Diesel Price Tops $4 a Gallon for First Time Since May
This story appears in the Aug. 27 print edition of Transport Topics.
The U.S. retail diesel average price rose 6.1 cents to $4.026 a gallon last week, the first time it has risen above $4 since May, the Department of Energy reported last week.
The increase was the seventh straight, for a total of 37.8 cents, DOE’s Energy Information Administration said after its Aug. 20 survey of fueling stations. Before the current streak, diesel prices had fallen for 12 consecutive weeks.
Diesel initially topped $4 a gallon this year on Feb. 27. It rose as high as $4.148 on April 9, and remained above $4 until May 14.
The retail gasoline average also rose for the seventh week, gaining 2.3 cents to $3.744 a gallon, the highest since May 14. Gasoline has gained 38.8 cents since July 2.
The most recent increases leave diesel 21.6 cents higher than a year ago, a 5.7% increase. Gasoline is 16.3 cents higher than the corresponding week in 2011, a 4.6% gain.
American Trucking Associations President Bill Graves told a television audience that rising fuel costs hurt not only the trucking industry, but the entire U.S. economy.
“It all gets passed through to consumers, and so at a time when consumers are already struggling financially, all of the sudden everything they buy on the store shelves is inching up a few pennies as well,” Graves told Lori Rothman in an Aug. 17 appearance on the show Fox Business.
Commercial trucking uses about 50 billion gallons of fuel a year. Based on a $4-a-gallon retail price for diesel, the industry will spend as much as $200 billion this year, Graves said.
Despite the high pump prices, Graves also told Rothman, the trucking industry supports raising the federal fuel tax to pay for infrastructure — especially as an alternative to additional highway tolls.
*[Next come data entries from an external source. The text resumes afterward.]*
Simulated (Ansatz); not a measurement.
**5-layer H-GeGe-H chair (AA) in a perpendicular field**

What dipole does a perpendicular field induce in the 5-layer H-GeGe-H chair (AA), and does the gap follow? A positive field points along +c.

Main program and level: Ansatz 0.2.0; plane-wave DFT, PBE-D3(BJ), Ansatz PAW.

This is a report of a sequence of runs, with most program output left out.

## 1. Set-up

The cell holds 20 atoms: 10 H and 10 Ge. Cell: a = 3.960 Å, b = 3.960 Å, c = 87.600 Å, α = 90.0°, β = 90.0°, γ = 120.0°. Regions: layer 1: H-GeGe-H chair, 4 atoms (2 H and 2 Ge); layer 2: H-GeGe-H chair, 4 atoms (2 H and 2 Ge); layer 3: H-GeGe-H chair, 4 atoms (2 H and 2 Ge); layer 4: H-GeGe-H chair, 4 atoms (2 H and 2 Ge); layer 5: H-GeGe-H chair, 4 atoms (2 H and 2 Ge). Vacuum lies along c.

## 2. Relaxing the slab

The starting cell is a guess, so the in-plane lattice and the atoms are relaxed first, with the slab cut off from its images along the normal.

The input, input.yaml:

“The diesel fuel tax is a fairly nominal amount to collect, but tolling is a substantial amount to collect,” he said. “So we still believe, in effect, the lesser of the evils for infrastructure investment is the federal fuel tax.”
Trucking spent $142.7 billion on fuel last year, ATA estimates, and Graves predicted that the 2012 figure will be noticeably higher.
The price of crude oil is largely to blame for the recent increases, said Timothy Hess, a fuel analyst with EIA.
“Crude oil has been seeing some upward pressure on issues in the Middle East, concerns over supply in regards to Iran, as well as some supply issues in the North Sea,” Hess told Transport Topics.
Crude’s price rose steadily last week, closing at $96.27 on the New York Mercantile Exchange on Aug. 23.
The Middle East issues in question include a sanction on Iran that has blocked oil exports since July. Iran has threatened since last year to block the Strait of Hormuz, through which about a fifth of the world’s oil travels on ships.
In addition, Chevron Corp.’s fuel refinery in Richmond, Calif., has not fully recovered from a fire in early August, so the West Coast is still bringing in diesel from other regions — or other countries, Hess said.
That was reflected in EIA’s survey, which found that the West Coast’s diesel price increased 10.2 cents a gallon to $4.254 last week, while the Rocky Mountains saw a 10.4-cent gain to $4.062.
With fuel prices soaring again, President Obama is considering a release of oil from the nation’s Strategic Petroleum Reserve.
It is “an option that is on the table” to increase supplies and lower prices, Obama aide Josh Earnest told Bloomberg News on Aug. 17.
He said no decision has been made and declined to provide further details.